The group recorded a series of highly influential albums, including 1981’s Stands for Decibels and 1984’s Like This.

A lesser-known item in the catalog is Christmas Time Again!, which is credited to the dB’s & Friends. Originally released in 1986 as an EP the record has been reissued a few times in subsequent years; a new, 2015 edition adds Robyn Hitchcock, Jeff Tweedy with Wilco, and Birds and Arrows to the party in the nine years since the album’s last release.

The dB’s material on that album was recorded at the time of the final album, 1987’s The Sound of Music and featured, until the 2015 edition, the Holsapple composition, “O Holy Night”. “We decided it needed a little airing out so we took it off this year,” he says.

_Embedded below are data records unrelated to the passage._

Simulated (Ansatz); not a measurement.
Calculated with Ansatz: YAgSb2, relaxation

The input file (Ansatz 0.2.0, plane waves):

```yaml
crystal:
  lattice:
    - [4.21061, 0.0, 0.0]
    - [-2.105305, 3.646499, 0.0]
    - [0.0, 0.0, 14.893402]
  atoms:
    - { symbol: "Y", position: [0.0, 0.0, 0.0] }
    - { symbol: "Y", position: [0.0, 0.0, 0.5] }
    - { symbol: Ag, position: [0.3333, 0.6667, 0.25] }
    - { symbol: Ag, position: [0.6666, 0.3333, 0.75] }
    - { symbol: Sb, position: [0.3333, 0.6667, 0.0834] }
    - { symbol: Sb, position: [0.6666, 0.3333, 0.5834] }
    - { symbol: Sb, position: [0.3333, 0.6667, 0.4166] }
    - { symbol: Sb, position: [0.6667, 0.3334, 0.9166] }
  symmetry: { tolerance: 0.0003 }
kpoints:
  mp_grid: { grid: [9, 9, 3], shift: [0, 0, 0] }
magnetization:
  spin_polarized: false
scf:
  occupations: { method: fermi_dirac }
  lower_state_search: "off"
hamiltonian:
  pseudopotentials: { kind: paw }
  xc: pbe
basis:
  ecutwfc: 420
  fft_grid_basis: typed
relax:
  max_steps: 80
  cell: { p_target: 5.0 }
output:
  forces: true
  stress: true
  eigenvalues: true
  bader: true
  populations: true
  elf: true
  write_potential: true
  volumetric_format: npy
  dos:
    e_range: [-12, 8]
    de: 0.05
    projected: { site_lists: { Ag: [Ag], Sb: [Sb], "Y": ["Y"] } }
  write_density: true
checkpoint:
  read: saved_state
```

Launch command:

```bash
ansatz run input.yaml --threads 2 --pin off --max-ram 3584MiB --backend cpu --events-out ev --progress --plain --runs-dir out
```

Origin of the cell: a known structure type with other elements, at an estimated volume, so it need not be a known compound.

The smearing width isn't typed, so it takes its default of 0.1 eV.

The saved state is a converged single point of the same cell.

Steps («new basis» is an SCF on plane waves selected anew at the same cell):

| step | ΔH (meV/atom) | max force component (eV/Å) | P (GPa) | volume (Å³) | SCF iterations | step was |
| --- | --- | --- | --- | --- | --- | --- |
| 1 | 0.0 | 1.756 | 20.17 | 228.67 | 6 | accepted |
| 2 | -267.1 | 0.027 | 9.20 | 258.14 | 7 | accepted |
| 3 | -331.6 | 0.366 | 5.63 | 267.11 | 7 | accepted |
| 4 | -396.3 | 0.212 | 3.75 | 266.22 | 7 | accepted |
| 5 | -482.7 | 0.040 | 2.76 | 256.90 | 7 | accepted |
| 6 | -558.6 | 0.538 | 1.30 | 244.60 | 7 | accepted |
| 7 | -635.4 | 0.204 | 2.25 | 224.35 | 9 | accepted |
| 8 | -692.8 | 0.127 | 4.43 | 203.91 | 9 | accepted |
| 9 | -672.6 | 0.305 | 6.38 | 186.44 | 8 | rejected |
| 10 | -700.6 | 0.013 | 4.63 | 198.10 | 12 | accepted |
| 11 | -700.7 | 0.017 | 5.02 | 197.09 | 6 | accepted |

Obsessives can also rejoice in the re-release of the self-titled EP by Sneakers, which featured Winston-Salem wunderkinds Rigby, Stamey and Mitch Easter just a few years before the formation of The dB’s and Easter’s equally impressive Let’s Active.

They’ve all come a long way since their days in the relatively isolated Winston-Salem of the 1960s and 1970s. So far, in fact, that at least one of that original dB’s crew isn’t sure that he’s even part of the music business anymore — none other than Peter Holsapple. “You might say that I’m on the other side of the world,” he says.

“I’m in a spiritual Timbuktu. You must understand that I’m doing it as a sort of part-time job. I do shows with Hootie and The Blowfish with whom I’ve played for 25 years. When they call I go. But having been party to all the industry stuff with both The dB’s and the Continental Drifters, my inclination to stay well is to stay away from that stuff. It’s always been odious and contemptible. It’s always been strategically positioned to fuck the artist. Playing music is still fun but you can’t depend on it for anything. If you try to be professional with it you find yourself inextricably bound to the commerce and you’re going to have a hard time keeping your family afloat. So, there it is. That’s my life, you’re welcome to it!”